Island Blog 111 Love Defiant

 

cute-old-cuoples-3

‘Love is giving someone the power to break your heart, and trusting them not to’.  Some wise soul said that, and I pinched it.

When we fall in love, we fall into infatuation at first.  We can think of nobody else all day.  Their face and voice lift us up to heights we never knew before.  Every time.

When I looked up Love on the interweb as my old ma calls it, every link on the first page and beyond guided me towards young love.  Now, young love is not just for the young.  The ‘young’ adjective describes Love, not the people feeling it.  We can fall in love at any age, and thankfully, we do or the world would be chock full of lonely old people, who have loved and lost and find they can love again.  But love is not just a feeling.  It’s a verb.  In order to maintain a love between two people, both have to work, sometimes, very hard and over long periods of time.

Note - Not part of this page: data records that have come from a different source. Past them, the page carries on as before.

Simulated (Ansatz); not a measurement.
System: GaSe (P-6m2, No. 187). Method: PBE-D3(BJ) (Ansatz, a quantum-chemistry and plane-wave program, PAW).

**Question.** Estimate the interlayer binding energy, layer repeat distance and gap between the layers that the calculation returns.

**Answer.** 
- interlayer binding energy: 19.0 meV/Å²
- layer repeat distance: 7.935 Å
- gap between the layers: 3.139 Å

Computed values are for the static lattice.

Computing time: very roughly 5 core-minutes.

So what is love, the verb?

Well, after the first overwhelment of love, hitting us right in the heart like a meteor has landed there, things slowly change.  Is this, we ask ourselves, the death of love?  Did I make a huge mistake? Is the ‘honeymoon’ period over?  Hopefully, yes.  Now we are getting real.

You may have made a mistake in your choice of lover, but you also may not, for at this point comes commitment, a cementing of a love, a choice to grow it into something long term, something that will sustain both people for the rest of their lives.  Ok, so we ‘commit’ whatever shape that takes and on we go.  At first we can allow things to irritate, because we are still floating on cloud nine and, as we know Love is blind.  But, when those things that irritate don’t disappear, we begin to wonder, because our initial plan to make the other person into a carbon copy of ourselves, isn’t working.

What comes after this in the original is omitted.